What does Indiana law say about joint legal child custody?

Child custody disputes can be an emotional. People who are ending their marriage often think about how much time they will spend with their children while wanting them to live in a stable and nurturing environment with as little disruption as possible. Although the law requires family law courts to issue child custody orders based on the best interests of the child involved, during a divorce lingering issues between a child's parents can make it difficult to come to an acceptable resolution to a child custody dispute.

In many cases, rather than award custody to one parent or another, a better solution is joint legal custody. Understanding what state law says about what is considered when making this order is key. When the decision is made as to whether there should be joint legal custody, the best interests of the child are paramount. Also, the parties who are set to have joint legal custody are generally encouraged to agree to it on their own.

Other considerations regarding joint legal custody include how suitable and fit the parties are; if those who have been given joint custody can communicate and show cooperation to benefit the child; if the child has any preferences and is at least 14-years-old to express those preferences; if the child has forged a relationship with those who are seeking joint custody; if those who are receiving joint custody live near one another and will continue to do so; and the emotional and physical environment of both locations where those granted joint custody live.

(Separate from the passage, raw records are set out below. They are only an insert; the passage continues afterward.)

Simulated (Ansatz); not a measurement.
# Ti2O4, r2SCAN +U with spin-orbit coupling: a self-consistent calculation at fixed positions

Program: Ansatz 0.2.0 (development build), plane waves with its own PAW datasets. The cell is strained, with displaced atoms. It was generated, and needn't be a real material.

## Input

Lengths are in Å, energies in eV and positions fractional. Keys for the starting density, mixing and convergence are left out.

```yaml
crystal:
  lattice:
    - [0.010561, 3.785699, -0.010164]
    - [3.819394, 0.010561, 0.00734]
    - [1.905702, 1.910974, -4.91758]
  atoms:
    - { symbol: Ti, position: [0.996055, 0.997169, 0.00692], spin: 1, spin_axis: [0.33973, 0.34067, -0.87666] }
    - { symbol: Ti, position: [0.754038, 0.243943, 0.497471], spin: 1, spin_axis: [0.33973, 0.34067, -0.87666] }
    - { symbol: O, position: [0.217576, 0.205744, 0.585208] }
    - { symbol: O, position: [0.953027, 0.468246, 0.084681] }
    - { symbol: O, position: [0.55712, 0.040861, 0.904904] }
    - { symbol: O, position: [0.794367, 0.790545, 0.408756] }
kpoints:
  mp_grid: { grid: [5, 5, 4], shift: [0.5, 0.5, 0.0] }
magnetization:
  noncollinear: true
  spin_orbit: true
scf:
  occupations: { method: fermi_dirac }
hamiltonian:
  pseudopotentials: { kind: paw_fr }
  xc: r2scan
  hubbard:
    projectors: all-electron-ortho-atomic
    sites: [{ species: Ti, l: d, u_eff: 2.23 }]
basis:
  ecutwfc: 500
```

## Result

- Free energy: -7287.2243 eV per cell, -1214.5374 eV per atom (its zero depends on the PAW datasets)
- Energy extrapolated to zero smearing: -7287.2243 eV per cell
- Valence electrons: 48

In a best-case scenario, parents agree that the child will benefit from a safe and loving environment and the person who provides that stability will have child custody. In some cases, joint child custody is the preferable solution. If the circumstances are in place for this to succeed, it is something to explore. Still, those who are in the middle of a divorce and/or a child custody dispute should have legal assistance for the duration of the matter to ensure their rights, and their child's best interests, are as fully protected as possible.